Australian government bonds still remain attractive to international investors despite recent Reserve Bank interest cuts, according to the international fund giant, Fidelity Worldwide Investment.
International investors, including many central banks, have flocked to relatively high-yielding Australian government bonds in the past few years, as the US and eurozone countries slashed their interest rates to historic lows.
Andrew Wells, fixed income investment chief for Fidelity, said this trend was likely to continue despite the recent rate cuts.
"If you are sitting in Australia, you probably think international investors will be less interested [after the rate cuts]," Mr Wells said. "However, if you look from overseas, Australia is still a very, very attractive place to invest."
Mr Wells told BusinessDay that many clients were coming out of Italian bonds and "buying Australian, Norwegian and Swiss and all these other high quality bonds, because they don't like the volatility in Europe."
Mr Wells, who is in charge of fixed income and real estate investment for the fund giant said conditions in Europe were still very bad. Southern European countries such as Spain, which has an unemployment rate of 27 per cent, were still teetering on the edge.
"In Europe, the big problems are so big, basically they will have low interest rates for a long period of time," he said.

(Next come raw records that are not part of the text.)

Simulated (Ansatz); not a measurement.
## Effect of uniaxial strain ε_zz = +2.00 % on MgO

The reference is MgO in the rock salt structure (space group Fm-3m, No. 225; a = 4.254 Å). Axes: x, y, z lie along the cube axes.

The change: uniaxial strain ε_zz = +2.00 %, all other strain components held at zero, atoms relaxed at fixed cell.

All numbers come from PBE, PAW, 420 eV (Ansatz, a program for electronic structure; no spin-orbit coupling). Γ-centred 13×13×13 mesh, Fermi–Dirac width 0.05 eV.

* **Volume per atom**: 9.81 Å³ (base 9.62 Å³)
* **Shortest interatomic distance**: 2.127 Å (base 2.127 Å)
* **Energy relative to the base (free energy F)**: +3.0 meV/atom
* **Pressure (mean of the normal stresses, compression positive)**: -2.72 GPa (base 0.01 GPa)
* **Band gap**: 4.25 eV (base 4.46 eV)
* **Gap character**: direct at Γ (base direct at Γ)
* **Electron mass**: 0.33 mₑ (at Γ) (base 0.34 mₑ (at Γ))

Australian government bonds are one of the few remaining triple-A rated bonds from the developed markets. Mr Wells said the Australian bond market also benefited from investors shifting from the issuance-weighted benchmark - dominated by troubled countries such as Italy and Spain - to the GDP-weighted bond benchmark, dominated by countries with stronger economies.
While Australian bonds make up a small share of the issuance-weighted index, they are a much bigger component of the GDP-weighted index.
"Most investors are saying, hang on a moment, why should I lend money to someone who needs to borrow a lot?" he said. "Actually, you want to lend to people who don't want to borrow because they are much more likely to pay it back."